Why Small Business Acquisitions Look So Attractive
Many business influencer’s have been touting the benefits of acquiring a small business and installing an operator. As someone who has invested in a handful of small businesses and has consulted for many more, I thought it would be remiss of me not to highlight some of the risks inherent in small business acquisitions.
I’m not aiming to be overly pessimistic. However, marginalizing or ignoring risk is the greatest mistake a financial commentator can make. Many business influencers in our space focus heavily on the upside, too often giving far less attention to potential risks. A more balanced approach is warranted.
This perspective was central to Episode 6: The Real Challenges of Small Business Investing of my podcast. I highlighted how risk is frequently overlooked. Over the next few posts, I’ll address specific challenges in small business acquisitions—starting with an in-depth look at the risks of financial leverage.
If an acquisition is successful, the economics can be highly attractive. Suppose you find a small business for sale. You think it will generate $250,000 in pre-tax cash flow after installing an operator. If you can acquire this business at five times cash flow, the purchase price is $1,250,000.
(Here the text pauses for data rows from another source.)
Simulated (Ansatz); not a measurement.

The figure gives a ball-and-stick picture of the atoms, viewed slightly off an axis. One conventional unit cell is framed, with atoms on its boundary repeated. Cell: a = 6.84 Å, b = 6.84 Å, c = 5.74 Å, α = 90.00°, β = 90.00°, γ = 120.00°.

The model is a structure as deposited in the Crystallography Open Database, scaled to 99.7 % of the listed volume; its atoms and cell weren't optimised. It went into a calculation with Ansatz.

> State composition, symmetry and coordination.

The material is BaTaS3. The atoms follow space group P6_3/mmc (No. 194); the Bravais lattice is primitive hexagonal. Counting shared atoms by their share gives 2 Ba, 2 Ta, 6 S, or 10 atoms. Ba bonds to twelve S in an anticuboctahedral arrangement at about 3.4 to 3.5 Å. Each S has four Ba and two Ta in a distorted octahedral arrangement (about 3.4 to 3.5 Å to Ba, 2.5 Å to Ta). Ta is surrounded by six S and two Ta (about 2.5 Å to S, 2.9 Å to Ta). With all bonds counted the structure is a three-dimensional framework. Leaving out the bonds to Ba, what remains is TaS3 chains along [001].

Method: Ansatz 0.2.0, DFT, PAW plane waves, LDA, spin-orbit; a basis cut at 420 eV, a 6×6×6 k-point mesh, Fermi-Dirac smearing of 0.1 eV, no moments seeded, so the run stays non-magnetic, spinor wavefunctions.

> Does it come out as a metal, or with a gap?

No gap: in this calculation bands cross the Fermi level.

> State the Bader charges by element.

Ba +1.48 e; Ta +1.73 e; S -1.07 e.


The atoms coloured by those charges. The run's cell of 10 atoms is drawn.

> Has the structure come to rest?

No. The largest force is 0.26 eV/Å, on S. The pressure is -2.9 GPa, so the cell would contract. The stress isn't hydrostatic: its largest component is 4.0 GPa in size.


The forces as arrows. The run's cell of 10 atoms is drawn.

Suppose that you can finance this acquisition with a Small Business Administration (SBA) loan for 90% of the purchase price. SBA loans require the borrower to pay an SBA guarantee fee on top of other closing costs, so loan fees are usually in the 4% – 5% range. The SBA requires the borrower to put up equity on both the loan costs and the acquisition price. Assuming the loan costs are 4.5% of the debt portion of the purchase price, the equity (down payment) needed for this deal is $130,062.50. The financing breakdown is below:

Assume you’re able to borrow at a 10-year amortization with an 8% annual rate. The monthly payment and yearly debt service are shown below:

I won’t bore you with the amortization on this loan, but after five years you’ve paid the loan down to $700,428. Assuming the value of the business equals the acquisition price, the equity in the business is $549,572. In addition, the cash flow exceeds the debt service, so you’ll have a cash surplus of $397,871. I’ve ignored taxes on the cash earnings, but the deductibility of the interest expense, the amortization of the acquired goodwill, and the depreciation of the tangible assets should shield you from taxes for at least a few years.
Between the cash surplus and the business equity, the $130,063 that you put up at closing is worth $947,443. This valuation is after five years. To explain it differently, even without reinvesting the cash flows, you have compounded your money by almost 49% annually. This occurred over a five-year period. It’s no wonder why there are many influencers promoting SMB acquisitions as a path to wealth creation. Find a few of these and you’ll be set for life.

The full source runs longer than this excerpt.